Over the whole of 2020, 66 enforcement actions were taken by the Tax Fraud Investigation Unit, including 53 property searches in 190 deployment locations. During the course of these searches, besides other evidence, 65 000 GB of data were seized. In addition, the investigators undertook 48 tax audits, including statutory business audits and supplementary VAT audits.
The Tax Fraud Investigation Unit is a nationwide specialist unit undertaking investigations into specific fiscal offences, its remit including both national coordination tasks and international collaboration in major cross-border cases of VAT fraud. Within the Tax Fraud Investigation Unit is the Central Liaison Office (CLO), which deals with all international mutual administrative assistance involving tax matters, as well as mutual legal assistance in fiscal proceedings. In 2020, the CLO processed around 6 900 cases, thus making a substantial contribution to the fight against international tax fraud.
Just some of the outstanding successes achieved by Austria's tax investigators...

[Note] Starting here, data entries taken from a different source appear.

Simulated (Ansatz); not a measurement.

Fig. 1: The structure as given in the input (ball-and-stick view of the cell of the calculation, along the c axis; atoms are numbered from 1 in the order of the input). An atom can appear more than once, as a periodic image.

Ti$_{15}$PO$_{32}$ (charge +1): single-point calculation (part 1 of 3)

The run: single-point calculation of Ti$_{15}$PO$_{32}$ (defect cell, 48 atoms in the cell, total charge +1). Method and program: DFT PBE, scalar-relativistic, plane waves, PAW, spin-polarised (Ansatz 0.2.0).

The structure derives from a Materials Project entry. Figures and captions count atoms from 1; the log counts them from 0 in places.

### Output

A food wholesaler based in Vienna, supplying mainly Chinese, Japanese and other Asian restaurants across Austria, was discovered to be evading tax by offering his customers the option of splitting product purchases across several invoices, with only some of the items being included in their restaurants' accounts, while the remainder were sold on the black market. During the course of investigations, searches took place at numerous restaurants across Austria, leading to the confiscation of numerous documents as well as cash in a value of around EUR 300 000. In all, tax evasion comprising VAT, income tax, corporate income tax, capital gains tax and payroll taxes was uncovered in a total sum of approximately EUR 2.6 million. The supply firm and the restaurants are now having to pay back the tax and in addition, within the framework of ongoing court proceedings, can expect to see the imposition of substantial fines.
A business operator in Upper Austria believed that temporarily fleeing to Turkey would provide a solution to his tax fraud problems. Prior to his departure, an audit of his firm had raised more questions than answers, and a premises search had revealed that the businessman had a network of around twelve companies that had been constructed purely in order to evade tax. The fraud essentially consisted of a document forgery service, whereby the businessman issued fake invoices, confirmations, shipping documentation, freight documents and other papers by which his customers could illegally buy and resell goods and, in the process, unlawfully reclaim input VAT. The evidence of all this was found on a USB stick in the businessman's trouser pocket. Overall, not only did he evade tax in a sum of around EUR 800 000. In addition, firstly he provided a hub for the illegal sales operations of the businesses that had arranged for the fictitious invoices to be issued, thereby faking non-existent transactions, and secondly, through this, he also abetted the tax evasion activities of his so-called 'business partners'. While, during the preliminary investigation, the perpetrator confessed to these offences, prior to his trial in 2017 he absconded to Turkey. Then, in 2020, the case took an unexpected turn, when he was spotted by an acquaintance in a shopping centre in Pasching, near Linz. The acquaintance notified the authorities and, following a manhunt, the man was arrested. Judgment has now been entered in the case, subject to appeal; the businessman - the first defendant - has been sentenced to a total of 40 months in jail (of which he must serve at least 24 months) and ordered to pay a fine of EUR 500 000 plus damages of EUR 634 434.59, while the second defendant – the offending business association - has received a fine of EUR 800 000.